It's a shame because I really do prefer it to the other browsers, for a variety of reasons.


As I said to the parent: please report your problems. Please include about:memory data. Vague complaints in online forums don't help us fix things.


Is firefox actually using memory in such a way that other programs can't use it, or is it simply making efficient use of memory but caching everything it can?


VM starts swapping so much that it is not usable anymore.


Ah, okay. By the way, I was just fiddling around and found "about:memory", which contains a lot of interesting information about memory usage and a couple tools for cleaning up memory. Might be interesting to look at when the browser starts bogging down your system.
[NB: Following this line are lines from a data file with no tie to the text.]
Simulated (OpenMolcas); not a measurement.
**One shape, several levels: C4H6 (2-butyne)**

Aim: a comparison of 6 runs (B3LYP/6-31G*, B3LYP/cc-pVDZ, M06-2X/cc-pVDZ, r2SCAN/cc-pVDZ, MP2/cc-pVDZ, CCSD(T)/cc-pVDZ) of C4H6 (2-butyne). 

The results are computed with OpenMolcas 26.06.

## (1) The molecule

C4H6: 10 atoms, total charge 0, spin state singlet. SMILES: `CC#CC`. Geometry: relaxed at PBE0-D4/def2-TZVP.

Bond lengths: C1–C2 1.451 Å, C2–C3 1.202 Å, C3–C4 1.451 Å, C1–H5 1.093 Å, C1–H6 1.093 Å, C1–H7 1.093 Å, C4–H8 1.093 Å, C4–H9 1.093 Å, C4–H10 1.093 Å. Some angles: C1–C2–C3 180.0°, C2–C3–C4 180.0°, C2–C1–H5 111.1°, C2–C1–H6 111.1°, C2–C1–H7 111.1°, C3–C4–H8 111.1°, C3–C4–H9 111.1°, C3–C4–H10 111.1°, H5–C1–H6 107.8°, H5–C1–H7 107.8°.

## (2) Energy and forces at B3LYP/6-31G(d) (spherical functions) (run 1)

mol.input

"about:memory" is probably great, but it is too detailed for someone who is not familiar with FF internal architecture. The way I see it it is mainly useful for FF developers.

I like "about:addons-memory" (available if you install https://addons.mozilla.org/en-US/firefox/addon/about-addons-...).


pdf.js uses HTML canvas elements to render each PDF page

If it's doing this for text or vector graphics content, then I'm of the strong opinion that they're doing it very wrong - HTML already has facilities to render text, and browsers support SVG for vector graphics. The canvas elements should be used for bitmap images only, since that's what they were designed for.

Edit: this thought occurred to me because the Chinese site Baidu has an online document viewer which basically converts uploaded PDFs into HTML and does it without needing to canvas everything; here's an example:

http://wenku.baidu.com/view/544340cea1c7aa00b52acb38.html

In my Chrome it takes ~60M sitting on the first page, complete with all the other pieces of the page (including ads). Scrolling through all the pages of the document, it ends up at ~130M.

Here is the original document:

http://www.promelec.ru/pdf/MBI5030%20Preliminary.pdf

When it is opened in PDF.js (v1.0.277) to the first page, I see ~95M and scrolling through all the pages makes it peak at ~270M; and this is just for the PDF viewer only, so there is clearly much room for improvement.


Sorry, but this is definitely a case where code speaks louder than words. PDF.js was a miracle for its time, and the guys behind it definitely aren't amateurs.

The PDF standard is far richer than the SVG object model, and not to mention SVG performance in just about every browser except for Chrome has always sucked balls.

Using canvas seems a solid trade off - pay upfront with RAM in order to consistently render and cache a page once, or try to jerry-rig some nasty translation to SVG that's painfully slow to zoom or scroll, and no longer renders consistently across browsers.


I'm not doubting that PDF.js is an amazing work of effort -they have essentially replicated the entire PDF rendering engine - but that considering a different approach, with a different set of tradeoffs, could yield a solution requiring far less memory and still have practical use.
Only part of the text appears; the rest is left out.